Today, Ferro says, there are still ongoing debates in France about the French Revolution of 1789, World War I, and other crucial events. He regards knowledge of French history as a very active element in the nation's political life, and contrasts it with the United States. "In America, analysis of the past is never related to the present, while with [the French], it's an active political issue all the time."

But Ferro and other French historians say that for all its obsession with the past, France has left many of its memories unresolved. For some 20 years after the end of World War II, for example, many -- perhaps most -- French citizens and some of the country's historians accepted the myth of a broad internal resistance to France's Nazi occupiers. There was, indeed, some resistance, particularly after it became clear the Allies would triumph, but there was also considerable collaboration with the Germans.
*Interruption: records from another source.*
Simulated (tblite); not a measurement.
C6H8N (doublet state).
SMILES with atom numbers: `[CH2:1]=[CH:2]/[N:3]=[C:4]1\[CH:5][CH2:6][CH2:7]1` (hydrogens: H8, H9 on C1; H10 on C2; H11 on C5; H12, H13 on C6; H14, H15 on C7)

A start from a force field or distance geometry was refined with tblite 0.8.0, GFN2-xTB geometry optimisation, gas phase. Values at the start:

Comforting to many citizens, the resistance myth also suited many politicians, whose own pasts had been ambiguous. They included the late French President Francois Mitterrand who, after being a member of the Vichy collaborationist government, became a resistance leader.

There was no serious academic debate in France on the complicity of the Vichy government in war crimes until the 1960s, when a U.S. historian, Robert Paxton, found proof of it in files that had always been accessible to French historians. His work, plus the release of Marcel Ophuls' film "The Sorrow and the Pity," which included interviews with French collaborators, served to reveal the reality of French wartime behavior. But the Ophuls film was not permitted to be shown on French television, then entirely controlled by the government, until 10 years after it was released commercially.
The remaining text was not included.